Dr. John E. Johnson

Dr. John E. Johnson


Most of us are familiar with the German proverb—“The main thing is to keep the main thing the main thing—and that is the main thing.” But what does this mean? How does one go about doing this? It’s like reading Simple Church, which calls for a radical culling of ”ministry creep” (the activities, traditions that collect in the church over the years), while leading a multifaceted church committed to being multicultural, global, community based, education centered, worship driven, reaching  students, children,… It sounds good, but how does one do this? What are the main things?

On a more personal level, Essentialism: The Disciplined Pursuit of Less, by Greg McKeown, is directed at individual lives. I have found this to be a timely book, for I think all too many of us live lives weighted down with nonessentials (life creep). It comes with living in a cluttered and distracted age, with overabundance and oversupply and countless expectations. The way of the essentialist is not about setting new goals in time management—it is about pausing to ask, “Am I investing my best energies in the best activities?” It’s not about getting more things done—but how to get the right things done. It really is the disciplined pursuit of less.

An essentialist approaches life in three ways. First, one explores and evaluates; second, one works through what must be eliminated; and third, one moves to action, executing one’s intentions.

Exploring entails taking time to escape to see the landscape, gain perspective, discern the essential few from the trivial many. Sometimes we have to stop and ask in a fresh way—“What really matters?”  “What am I passionate about and good at? What is it that will meet a significant need?” Essentialists are powerful observers and listeners. Last week I had lunch with a small group which included a university president. I couldn’t help but notice that while others spoke, he spent much of his time capturing the conversation in his spiral notebook. I’m told that he does this with most appointments. As I listened to his journey, I was impressed he is an essentialist, an observer of life, listening for what is essential.

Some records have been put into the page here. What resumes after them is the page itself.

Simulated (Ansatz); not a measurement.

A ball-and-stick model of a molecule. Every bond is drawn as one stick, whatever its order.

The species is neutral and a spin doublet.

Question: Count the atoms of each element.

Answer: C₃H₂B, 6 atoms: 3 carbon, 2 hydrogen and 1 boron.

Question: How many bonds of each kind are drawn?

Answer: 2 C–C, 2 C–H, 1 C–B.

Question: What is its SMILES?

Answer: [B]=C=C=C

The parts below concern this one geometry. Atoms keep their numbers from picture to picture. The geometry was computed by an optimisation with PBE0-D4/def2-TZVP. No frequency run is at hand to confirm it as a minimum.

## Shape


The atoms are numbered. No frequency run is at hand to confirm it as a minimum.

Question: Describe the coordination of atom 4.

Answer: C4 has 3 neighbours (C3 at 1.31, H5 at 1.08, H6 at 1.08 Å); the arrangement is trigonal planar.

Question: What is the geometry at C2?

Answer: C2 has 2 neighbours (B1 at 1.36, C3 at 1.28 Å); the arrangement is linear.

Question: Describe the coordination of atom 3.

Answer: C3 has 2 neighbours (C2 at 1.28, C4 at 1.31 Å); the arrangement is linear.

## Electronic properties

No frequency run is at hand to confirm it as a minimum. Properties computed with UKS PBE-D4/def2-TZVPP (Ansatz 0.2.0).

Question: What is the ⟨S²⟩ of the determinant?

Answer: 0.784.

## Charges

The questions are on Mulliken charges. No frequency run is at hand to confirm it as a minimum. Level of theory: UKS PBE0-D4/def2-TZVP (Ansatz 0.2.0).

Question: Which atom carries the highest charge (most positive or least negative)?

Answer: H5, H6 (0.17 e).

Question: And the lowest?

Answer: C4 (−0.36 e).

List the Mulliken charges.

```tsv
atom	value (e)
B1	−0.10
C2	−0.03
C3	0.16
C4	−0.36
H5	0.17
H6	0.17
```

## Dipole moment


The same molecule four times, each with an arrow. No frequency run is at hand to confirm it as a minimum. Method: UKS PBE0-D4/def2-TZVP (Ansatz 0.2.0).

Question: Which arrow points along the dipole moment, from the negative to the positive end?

Essentialists exercise the serious discipline of cutting out competing priorities. While a nonessentialist thinks almost everything is essential, an essentialist thinks almost everything is nonessential.  Essentialists actively eliminate those things that do not make a contribution. In leading an organization, they ask, “If we could be truly excellent at only one thing, what would it be?” This requires the courage to say no—gracefully. The result may be an initial disappointment, but it is usually followed by respect. Some of the most effective people are really good at saying no.

Essentialism marked the earthly life of Jesus. He could have easily spread Himself thin, seeking to fulfill peoples’ expectations, but He didn’t. To the surprise of some, He often slipped away. To the comment “Everybody is looking for you” (Mark 1:37), Jesus said “Let’s go somewhere else”.  Sometimes elimination involves uncommitting. Sometimes we have to cut our losses and admit our mistake of saying yes, our nature to attempt too much. Essentialists become really good at editing. Just as the best movies and the best books have the best editors, so the best lives submit to severe editing. Subtraction allows for the addition of a fuller life.

All of this implies good execution, and this requires a good system. McKeown exhorts those committed to Essentialism to develop buffers, margins that prepare for the unforeseen and unexpected. I am not so good here. I tend to be too optimistic about time (I can get there in five minutes, I can finish this project by Friday). The result is hurry, all-nighters, and stress (and chronic lateness)—marks of a non-essentialist. Nonessentialists react to rather than anticipate crises. Essentialists prepare for them. They discover a routine, a flow that embraces what is essential. Routines go a long way to making execution effortless.  Finally, good execution requires present focus.  If you spend more time thinking about the past or preparing for the future, there is a chance you will miss the present. Essentialists go after the kairos moments served up in the here and now.

McKeown warns that becoming an essentialist will set you apart. While others are saying yes, you are saying no. You will find yourself speaking less and listening more. Life will be less about stress and more about impact. You will find yourself living the German proverb.